Subject: Kernel profiling - solved? (or where, oh where has nullproc gone?)
To: Jonathan Stone <jonathan@DSG.Stanford.EDU>
From: Michael L. Hitch <mhitch@lightning.oscs.montana.edu>
List: port-mips
Date: 02/27/1999 11:37:10
On Tue, 23 Feb 1999, Jonathan Stone wrote:

> My hunch is the problem area is somehwere in the
> cpu_switch()/idle()/switch_exit()/sw1 machinery, since I consistently
> saw traps immediately after the asm() label in tsleep() -- when
> running on proc0, so it's probably setting a process up to be reaped.

  This is pretty close to what's wrong...

  I belive the problem is Castor's removal of using nullproc for
switch_exit().  Switch_exit() is now using the kernel stack for proc0 -
but proc0 is an active process.  It's a very bad idea to have two
processes/threads using the same stack!

  Upon startup, after mach_init() returns, the kernel stack is changed to
use the proc0paddr stack, and main() is called.  After main() has forked
the init process and started the pagedaemon and reaper threads, it calls
uvm_scheduler(), which ends up in tsleep() - using the proc0paddr stack.

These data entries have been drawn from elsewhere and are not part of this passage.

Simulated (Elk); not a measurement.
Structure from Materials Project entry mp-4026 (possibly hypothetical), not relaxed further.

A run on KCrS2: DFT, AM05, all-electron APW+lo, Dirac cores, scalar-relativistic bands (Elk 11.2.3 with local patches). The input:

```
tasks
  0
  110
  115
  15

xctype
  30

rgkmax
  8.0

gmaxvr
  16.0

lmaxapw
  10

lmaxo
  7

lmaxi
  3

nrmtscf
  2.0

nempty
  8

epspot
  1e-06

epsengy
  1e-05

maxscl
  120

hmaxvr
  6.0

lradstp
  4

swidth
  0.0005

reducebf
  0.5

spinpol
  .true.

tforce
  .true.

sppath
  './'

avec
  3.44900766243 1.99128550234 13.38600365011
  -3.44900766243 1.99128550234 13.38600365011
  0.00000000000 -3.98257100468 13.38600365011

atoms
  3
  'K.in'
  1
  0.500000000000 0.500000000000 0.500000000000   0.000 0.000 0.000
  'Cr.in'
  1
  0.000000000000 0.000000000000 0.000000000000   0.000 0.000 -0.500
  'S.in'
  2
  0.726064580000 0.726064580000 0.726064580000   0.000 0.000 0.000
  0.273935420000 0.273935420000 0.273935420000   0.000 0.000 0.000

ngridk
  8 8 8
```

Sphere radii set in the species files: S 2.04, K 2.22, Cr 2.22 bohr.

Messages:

  Later, switch_exit() gets called and switches to the same proc0paddr
stack.  This has normally worked so far because exit2() has not used
enough of the proc0 stack to overwrite the critical portion of the stack
frame used by uvm_scheduler()/tsleep()/mi_switch()/cpu_switch().  Adding
kernel profiling appears to increase the stack usage just enough that
the exit2() patch now clobbers something critical for uvm_scheduler().
The next time uvm_scheduler() exits (or attempts to exit) out of it's
tsleep(), the stack has been corrupted.

  I'm now running a fully-profiled kernel by calling main() using the
first half of proc0's u-area for the initial stack, and using the second
half for switch_exit()'s stack.  A dump of proc0paddr shows that proc0
has used at most 0x960 bytes (which gets uncomfortably close to the proc0
pcb), and switch_exit() has used at most 0x140 bytes.  I can also see that
the 0x140 bytes used by switch_exit() is sufficient to overwrite the stack
frame in uvm_scheduler() when both are using the same stack.

  Ah - things become much clearer now:  exit2() calls wakeup(), which just
happens to be in kern_synch.c.  Apparently the call to _mcount() in
wakeup() is just enough to clobber uvm_scheduler()'s stack frame.  I'd
guess that if kern_synch.c is not profiled, then it doesn't corrupt the
stack frame used by uvm_scheduler().

  So it appears that switch_exit() needs to use a different stack than
proc0.  It doesn't appear to need a very big one, so allocating USPACE for
the stack is probably overkill.  Even allocating a single page might be
more space than actually required, although I'm not certain if more might
be used in some situations.  The wakeup() in exit2() will force the reaper
process to run, so switch_exit() will have a runnable process to switch to
after exit2() returns, so will not be running on the current stack very
long.  Also, since switch_exit() is called at splhigh, there shouldn't be
any worries about interrupts using more stack space.

Michael